Friday, February 26, 2010


In October of 2008 I attended a special lecture by scholar
Leslie S. Klinger, celebrated editor of The New Annotated Sherlock Holmes, hosted by the local Sherlockian society of Minneapolis.
Halloween, my most celebrated holiday, was fast approaching and the esteemed editor was on a national promotional tour for his latest book, The New Annotated Dracula, which was also to be the subject of his lecture. I was writing The Evil of Dracula at that same time, and I expected an entertaining evening congenially compatible to the upcoming night of frights, nothing more. Something much more profound was going to happen for me.

Leslie's informal, fascinating discussion of
Dracula, Bram Stoker, and, inevitably, Sherlock Holmes was delivered with great wit and charm. Then, suddenly, I felt an odd crawling under my skin when he began to talk about a number of existing literary works that mixed the Great Detective and the Vampire King together. Of course, I had written such an adventure in Scarlet in Gaslight, first published in the late 1980s. Imagine my surprise when Les further flattered, and flabbergasted, me by enthusiastically singling out my book before the listening audience.

I was stunned. Completely floored. Was this some kind of a joke? Did he somehow know I was there? There was a buzzing in my ears, that must have been my pounding blood rushing through my temples. Lisa later told me that I looked upon the verge of tears. I simply didn't know how to react. I'd never had a public affirmation quite like that before, not to mention from such a respected researcher. That meant more to me than even the Eisner Award nomination that the book had received back when it was first published.
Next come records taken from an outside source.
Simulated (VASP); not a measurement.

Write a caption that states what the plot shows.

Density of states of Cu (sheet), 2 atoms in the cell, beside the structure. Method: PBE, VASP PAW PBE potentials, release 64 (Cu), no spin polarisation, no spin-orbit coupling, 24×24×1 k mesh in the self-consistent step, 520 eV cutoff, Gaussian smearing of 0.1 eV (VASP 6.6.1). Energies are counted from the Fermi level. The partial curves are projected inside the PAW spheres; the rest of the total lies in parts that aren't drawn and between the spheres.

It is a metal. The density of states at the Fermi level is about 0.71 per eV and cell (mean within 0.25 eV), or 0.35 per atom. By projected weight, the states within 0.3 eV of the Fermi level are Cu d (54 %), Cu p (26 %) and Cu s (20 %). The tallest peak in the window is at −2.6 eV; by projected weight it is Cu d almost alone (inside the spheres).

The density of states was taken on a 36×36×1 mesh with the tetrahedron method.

After the lecture, Les was directed to a table where the crowd could meet him and get their copies of his books autographed. I purposely waited to be last. I just had to thank Les for his kind words, and I wanted him to myself for a few minutes. When I introduced myself his eyes immediately widened, obviously as unexpected to meet me as I was to hear his praise of my work. We chatted about Dracula and Sherlock Holmes for a little while, and it became obvious that Les was very familiar with my other related books, including "The Season of Forgiveness", a somewhat obscure Sherlock Holmes tale that I'd written for an AIDS Research Christmas anthology in 1990. Happily we've since become good friends and, amusingly, Les admitted upon first meeting me that he was very surprised I wasn't British.

Moonstone approached me for a new double volume, combining Scarlet in Gaslight in its sixth printing, and A Case of Blind Fear in its fifth, I immediately asked Les to provide an introduction. I requested a new foreword from my original publisher, Dave Olbrich, formerly of Malibu Comics, as well. Both gentlemen kindly consented. At the eleventh hour, due to a complication at the printer, sadly neither of the new intros made it into the book. I deeply regret that, but it was truly no one's fault. However, Leslie Klinger has graciously given me permission to post his special introduction here on my Blog. If Dave is also willing, I'd very much like to add his fabulous foreword, as well.

Before turning this over to Les, I'd like to especially thank Joe Gentile, Publisher of Moonstone, who has been a champion of these books, keeping them in print for almost a decade. Also, I want to express my deep appreciation to artist Gary Carbon, who's brilliant cover painting transfuses rich new life to my twenty year old vision of Sherlock Holmes and Count Dracula meeting upon a mutual battlefield.

Thank you, gentlemen, all!

PS: Thanks to Ray Riethmeir for providing me with the photograph of Leslie Klinger and I meeting for the first time.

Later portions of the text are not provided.